I'm writing a simple code on Linux that writes into a file. That file will be stored in specific path ( not the same path where the executable is located ).The problem is that when I execute the code , the program is terminating with segmentation fault (core dump)
Here is my code :
#include <stdio.h>
int main ()
{
FILE * pFile;
char buffer[] = { 'x' , 'y' , 'z' };
pFile = fopen ("/home/medwajih/Desktop/bufferfile/buffer.txt", "wb");
fwrite (buffer , sizeof(char), sizeof(buffer), pFile);
fclose (pFile);
return 0;
}
Note that the exe of the program is in "/home/medwajih/Desktop/" and the location where I want to create the buffer.txt file is "/home/medwajih/Desktop/bufferfile/"
Thank you.
If the fopen
fails (such as if the /home/medwajih/Desktop/bufferfile
directory does not exist, or the file exists but has permissions that disallow you replacing it), then pFile
will be set to NULL.
Attempting to use it is then undefined behaviour.

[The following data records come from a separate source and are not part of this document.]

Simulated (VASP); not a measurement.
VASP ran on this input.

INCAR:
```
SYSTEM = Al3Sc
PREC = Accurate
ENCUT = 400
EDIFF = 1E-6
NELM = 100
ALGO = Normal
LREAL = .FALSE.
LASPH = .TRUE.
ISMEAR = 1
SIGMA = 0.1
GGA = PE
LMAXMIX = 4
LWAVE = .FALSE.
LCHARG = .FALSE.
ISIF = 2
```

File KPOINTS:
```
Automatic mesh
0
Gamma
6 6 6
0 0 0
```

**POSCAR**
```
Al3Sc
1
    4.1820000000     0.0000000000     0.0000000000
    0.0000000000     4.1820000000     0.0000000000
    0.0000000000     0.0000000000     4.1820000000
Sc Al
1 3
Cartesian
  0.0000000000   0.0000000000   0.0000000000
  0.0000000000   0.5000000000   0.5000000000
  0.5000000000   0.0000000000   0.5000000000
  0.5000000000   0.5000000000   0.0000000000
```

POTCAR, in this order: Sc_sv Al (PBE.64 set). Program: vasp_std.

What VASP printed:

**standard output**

You should generally check all calls that may fail to ensure they don't cause issues later on, such as with:
pFile = fopen ("/home/medwajih/Desktop/bufferfile/buffer.txt", "wb");
if (pFile == NULL) {
fprintf (stderr, "Could not create file\n");
return 1;
}
If the problem is actually that the directory does not exist, you can call mkdir
beforehand. And, of course, check the return value of that as well :-)
If it's something else (there's not really enough information in the question to ascertain what it is), you need to find a different way to rectify the problem.